December 29, 2004

Buying The Farm

Andrew Samwick doesn't favor agricultural subsidies, really, but he says something odd in this post. In response to a statistic noting that "nearly 70 percent of the subsidies go to the top 10 percent of agricultural producers," he asks how much these 10 percent of farms actually produce:
If it is about 70 percent, then we would figure that there is probably nothing perverse about the way the subsidies are being doled out.
But that doesn't seem like a good way to evaluate a distribution at all!

Let's imagine I have 10 farmers in my imaginary country, none of them receiving subsidies. One farmer, Farmer Joe, produces 70 percent of the country's food. But for various reasons, he also turns massive profits while doing so. Now the other nine farmers produce the other 30 percent of the country's food, but they are all in danger of going bankrupt, or are exceedingly poor. Clearly, giving 70 percent of all agricultural subsidies to Farmer Joe is somewhat frivolous here. Not only that, but it ends up being harmful—you get overproduction of food, spur environmental waste, promote poor farm management, and indirectly hurt Third World farmers.
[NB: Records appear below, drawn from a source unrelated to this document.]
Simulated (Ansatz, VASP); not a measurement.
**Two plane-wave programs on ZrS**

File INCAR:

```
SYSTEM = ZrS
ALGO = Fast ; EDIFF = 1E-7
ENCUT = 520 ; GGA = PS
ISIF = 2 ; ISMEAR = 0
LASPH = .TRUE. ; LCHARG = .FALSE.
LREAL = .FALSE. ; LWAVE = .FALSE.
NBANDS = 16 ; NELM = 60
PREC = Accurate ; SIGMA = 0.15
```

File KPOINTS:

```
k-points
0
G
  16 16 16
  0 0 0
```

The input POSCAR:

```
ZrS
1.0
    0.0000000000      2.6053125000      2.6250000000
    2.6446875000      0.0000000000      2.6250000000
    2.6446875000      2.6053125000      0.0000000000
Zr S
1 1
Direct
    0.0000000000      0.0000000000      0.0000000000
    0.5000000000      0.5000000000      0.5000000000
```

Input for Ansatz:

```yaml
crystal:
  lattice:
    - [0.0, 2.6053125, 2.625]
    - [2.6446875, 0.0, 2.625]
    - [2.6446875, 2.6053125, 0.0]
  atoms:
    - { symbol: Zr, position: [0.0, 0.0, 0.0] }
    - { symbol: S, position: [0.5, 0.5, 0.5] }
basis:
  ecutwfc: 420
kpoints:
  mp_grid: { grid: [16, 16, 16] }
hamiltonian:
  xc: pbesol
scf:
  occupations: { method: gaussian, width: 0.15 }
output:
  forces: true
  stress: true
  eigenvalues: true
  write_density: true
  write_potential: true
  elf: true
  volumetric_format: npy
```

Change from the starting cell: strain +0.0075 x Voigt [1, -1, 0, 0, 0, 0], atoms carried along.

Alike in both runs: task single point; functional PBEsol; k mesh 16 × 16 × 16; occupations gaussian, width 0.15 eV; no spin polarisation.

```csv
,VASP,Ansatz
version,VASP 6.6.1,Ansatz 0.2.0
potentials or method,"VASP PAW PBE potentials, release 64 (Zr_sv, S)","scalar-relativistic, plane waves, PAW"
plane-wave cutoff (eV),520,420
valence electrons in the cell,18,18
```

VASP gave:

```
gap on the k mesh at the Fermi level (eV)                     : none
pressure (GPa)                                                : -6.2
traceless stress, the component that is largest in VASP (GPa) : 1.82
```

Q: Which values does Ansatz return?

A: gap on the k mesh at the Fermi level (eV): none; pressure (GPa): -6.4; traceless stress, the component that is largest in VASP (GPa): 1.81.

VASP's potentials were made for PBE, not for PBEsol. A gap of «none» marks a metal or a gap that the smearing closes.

Now my imaginary world sounds very similar to the real world, where farms are expected to pull in a record net cash income of $73.7 billion in 2004—most of that going to the top 10 percent. And yet agricultural subsidies continue to rise. So while I'm not sure exactly how to measure the efficiency of subsidies, doing it like Professor Samwick did above seems to miss something. The rest of his post is quite interesting, though.